I’m sorry, go ahead, Robin, continue please? Yes.
I think also just with a couple of security incidents in Europe that investor concern might be like if that’s impacting demand. So maybe you can clarify if it’s that, or if it’s, in fact, that you’d rather get the higher price and didn’t want to be further ahead in volume?
Got it. So first of all, yes, absolutely, we haven’t been able to measure any kind of impact from the various geopolitical issues and events in Europe and that sort of thing. So we haven’t seen any lost momentum. We see strong momentum in the business all the way through, it’s very early to be talking about first-half of next year. But through the first-half of next year, we’re up on occupancy, up on pricing, against a very tough comparison, because obviously a strong year this year, strong year last year, so lot’s of momentum in the business for certain. Your comment about optimization of the booking curve looking at price versus volume at different points in time and booking curve is absolutely true. We have a new revenue management tool for a number of other brands and we are constantly always optimizing across – brands across multiple source markets and itineraries. And so that is a fair comment. But with regards momentum in the business, now the momentum is very strong.
Okay, now that’s great. Thanks. And then just to clarify a little further on your – so your guidance for Q3 is higher than what Street expectations were and I think there were concerns about Europe. So the Q3 guidance is great. And I know you tend to be conservative here looking at Q4 and you said that’s kind of your best guess as of now. But just trying to think about, I mean, you guys have nicely beat your guidance every quarter lately. And so when we look at your guidance for Q4, I’m getting something like 1% to 1.5% yield range. I’m just trying to think what we should think about that as you’re conservative to your guidance and we should look at it through the same lens that we’ve looked at your guidance the last couple of quarters, which has – you’ve managed to come in better than. I’m wondering is there anything, in particular, dry-docks or something in the comp that is more concrete that that would make the number in that range?
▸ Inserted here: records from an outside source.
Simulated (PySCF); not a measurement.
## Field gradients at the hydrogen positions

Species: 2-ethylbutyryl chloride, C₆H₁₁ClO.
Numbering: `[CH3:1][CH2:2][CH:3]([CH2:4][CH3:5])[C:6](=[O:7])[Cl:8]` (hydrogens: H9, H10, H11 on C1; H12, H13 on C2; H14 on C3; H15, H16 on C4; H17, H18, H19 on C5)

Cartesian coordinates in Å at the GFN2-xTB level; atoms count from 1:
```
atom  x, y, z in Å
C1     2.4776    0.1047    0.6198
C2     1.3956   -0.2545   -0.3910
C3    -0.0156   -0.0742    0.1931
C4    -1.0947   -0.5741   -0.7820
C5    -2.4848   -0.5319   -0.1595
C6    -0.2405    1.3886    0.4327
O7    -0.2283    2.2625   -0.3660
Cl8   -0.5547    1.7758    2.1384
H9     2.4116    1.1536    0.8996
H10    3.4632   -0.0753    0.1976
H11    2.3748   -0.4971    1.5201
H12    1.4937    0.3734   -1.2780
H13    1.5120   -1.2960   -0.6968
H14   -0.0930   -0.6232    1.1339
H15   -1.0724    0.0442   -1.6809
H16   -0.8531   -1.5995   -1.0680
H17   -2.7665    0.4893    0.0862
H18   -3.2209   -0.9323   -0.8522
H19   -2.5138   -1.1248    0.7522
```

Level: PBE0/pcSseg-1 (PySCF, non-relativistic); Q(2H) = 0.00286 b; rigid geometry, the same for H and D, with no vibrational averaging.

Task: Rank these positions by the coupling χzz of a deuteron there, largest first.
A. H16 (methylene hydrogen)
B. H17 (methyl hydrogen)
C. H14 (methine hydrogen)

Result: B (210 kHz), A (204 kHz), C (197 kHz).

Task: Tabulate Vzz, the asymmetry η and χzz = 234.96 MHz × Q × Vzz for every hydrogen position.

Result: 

Look I think, the reality is that we have beat the number of quarters in a row, one quarter that won’t happen. And hopefully, it’s not any quarter soon, but it’s bound to happen eventually. We always give our best guesstimate. There are always things that happen in the market, as you know. I mean, we’ve gone through a lot of stuff, fuel, currency – fuel and currency moving together at the same time. We have all kinds of other issues with, you can’t go to Istanbul, you can’t go here, typhoons, hurricane, cyclones all that stuff. So we always give our best estimate, but we don’t think, we’re being ultraconservative. But obviously, we do factor in that things can go wrong. And we want to still perform and we will deliver towards the double-digit return of invested capital which is our commitment. We’re marching hard and fast towards that, and we do have tougher comparisons as Steve pointed out in his question in the fourth quarter as well than we had in these other quarters where we’ve done about a 4%, et cetera, versus prior year.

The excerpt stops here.